42
20
roganartu
> Keeping the dependency information in a database, which is queried during the resolution process, allows us to choose dependencies using criteria specified by the developer instead of merely importing the latest possible versions, as pip's backtracking algorithm does. You can specify quality criteria depending on the application's traits and environment. For instance, applications deployed to production environments must be secure, so it is important that dependencies do not introduce vulnerabilities. When a data scientist trains a machine learning model in an isolated environment, however, it is acceptable to use dependency versions that are vulnerable but offer a performance gain, thus saving time and resources.

This seems like a really bad idea to me. I could understand and perhaps get behind the idea that you might use something like this to find the optimal version of a package to use in a given project, but unexpected differences between your development environment and production are a common source of outages.

It also requires using a different package manager called Thamos: https://thoth-station.ninja/docs/developers/thamos/. This tool then outputs requirements files compatible with Pipenv, pip, or pip-tools (though notably not Poetry).

That being said, all of the examples and config seems very centered around ML use cases, with the Thamos config accepting settings for OS, cpu, and cuda versions. Is variance in performance between otherwise-compatible versions of ML packages really that big a problem?

deycallmeajay
Yeah this sounds like a terrible idea. The current goal is to build reproducible and hermetic builds. By adding more complexity it’ll be much more difficult to get the same artifact, build after build as well as give another method for attackers to achieve supply chain injections.
benjamir
Yeah: Use even more complexity to build software. How about taming software? (duckandcover)
akx
Um...

> The Python Packaging Authority (PyPA), along with the Python community, is working on an endpoint to provide the dependency information.
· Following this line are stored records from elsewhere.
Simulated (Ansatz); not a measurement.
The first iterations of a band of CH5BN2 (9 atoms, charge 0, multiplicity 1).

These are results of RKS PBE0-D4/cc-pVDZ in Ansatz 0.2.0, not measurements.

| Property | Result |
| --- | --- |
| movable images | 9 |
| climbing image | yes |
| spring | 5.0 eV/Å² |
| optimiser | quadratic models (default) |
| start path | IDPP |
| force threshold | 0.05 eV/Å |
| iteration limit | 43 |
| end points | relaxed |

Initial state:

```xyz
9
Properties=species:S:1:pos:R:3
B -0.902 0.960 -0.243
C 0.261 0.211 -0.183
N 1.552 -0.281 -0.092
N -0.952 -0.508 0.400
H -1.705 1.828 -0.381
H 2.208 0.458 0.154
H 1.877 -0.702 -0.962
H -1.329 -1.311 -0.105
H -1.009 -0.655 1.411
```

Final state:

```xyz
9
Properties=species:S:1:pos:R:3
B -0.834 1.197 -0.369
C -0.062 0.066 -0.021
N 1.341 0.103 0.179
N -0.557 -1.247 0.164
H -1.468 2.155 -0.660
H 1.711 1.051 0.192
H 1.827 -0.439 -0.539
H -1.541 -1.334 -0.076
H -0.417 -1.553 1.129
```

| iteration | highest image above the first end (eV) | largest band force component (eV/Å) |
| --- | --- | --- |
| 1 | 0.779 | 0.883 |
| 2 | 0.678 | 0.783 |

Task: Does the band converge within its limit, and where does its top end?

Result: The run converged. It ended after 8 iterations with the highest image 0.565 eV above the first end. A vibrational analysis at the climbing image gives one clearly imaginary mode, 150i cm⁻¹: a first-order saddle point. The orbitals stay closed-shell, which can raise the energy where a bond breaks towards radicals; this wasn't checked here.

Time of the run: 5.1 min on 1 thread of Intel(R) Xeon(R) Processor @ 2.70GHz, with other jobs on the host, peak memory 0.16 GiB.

So what is the `requires_dist` key in e.g. https://pypi.org/pypi/Django/3.2/json ?

(My experimental dependency locking tool Pipimi (https://github.com/akx/pipimi/blob/f055b0c0/pipimi.py#L43-L5...) uses that endpoint.)

dgan
Hm bike shedding, but "thoth" is a horrible name for anyone who isn't a proficient English speaker. I honestly can't pronounce it
zuj
Why, I mean, why ? I am serious, why ?
TotallyNotOla
I see it's time to update xkcd 1987. https://xkcd.com/1987/